Heat a large skillet over medium heat. Once hot, add 2 tablespoons oil. When it shimmers, place a pancake in the pan. Let it cook until the surface is golden, about 3 minutes, then slip with a spatula. Be careful of spattering oil! It is a good idea to peek under the pancake often.
If pancake becomes dry and starts to burn, add a little more oil, ½ teaspoon at a time and/or reduce heat. Continue cooking until both sides are golden and crispy.
Turn pancakes onto cutting board, dab with paper towels to remove excess oil and slice into wedges. Serve with dumpling sauce.
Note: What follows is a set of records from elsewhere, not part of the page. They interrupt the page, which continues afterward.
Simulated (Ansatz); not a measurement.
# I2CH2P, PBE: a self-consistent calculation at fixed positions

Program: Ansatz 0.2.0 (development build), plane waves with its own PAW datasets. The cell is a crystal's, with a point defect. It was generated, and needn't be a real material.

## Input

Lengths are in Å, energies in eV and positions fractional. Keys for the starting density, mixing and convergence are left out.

Lemon And Asparagus Quiche
Makes 1 quiche. Adapted from Doriegreenspan.com
Served with a tossed salad, a custard-filled quiche is just as good for dinner as it is for brunch or breakfast. In this spring version, the pastry crust is loaded with tender stalks of asparagus and fresh herbs, with lemon zest adding fresh citrus notes.
A tart pan is ideal but if you are without, no worries: I made mine in a springform pan and it turned out fine. Because the filling is wet, it’s important to blind bake the crust so you don’t end up with a soggy bottom.
- For crust
1 ¾ cups all-purpose flour, plus more for dusting
1 teaspoon coarse salt
1 stick cold unsalted butter, cut into pieces
1 large egg, plus 1 large egg yolk
3 tablespoons ice water
- For filling
½ pound asparagus, trimmed
1 ½ teaspoons unsalted butter
2 small shallots, finely minced
Fine sea salt and freshly ground black pepper
Zest from 1 lemon, preferably organic
2 large eggs
½ cup heavy cream
1/3 cup sour cream
¼ cup minced mixed fresh herbs
2 tablespoons finely grated Parmesan, optional
Olive oil, for brushing
Prepare crust: In bowl of food processor, pulse flour and salt until combined, then add butter and pulse until mixture resembles coarse meal. In separate bowl, whisk together egg and yolk with ice water. Add to flour mixture and pulse until moist crumbs start to form (no longer). Form dough into a disk (or 2 disks if making 2 quiches in pie plates), cover in plastic and refrigerate at least 30 minutes and up to 4 hours.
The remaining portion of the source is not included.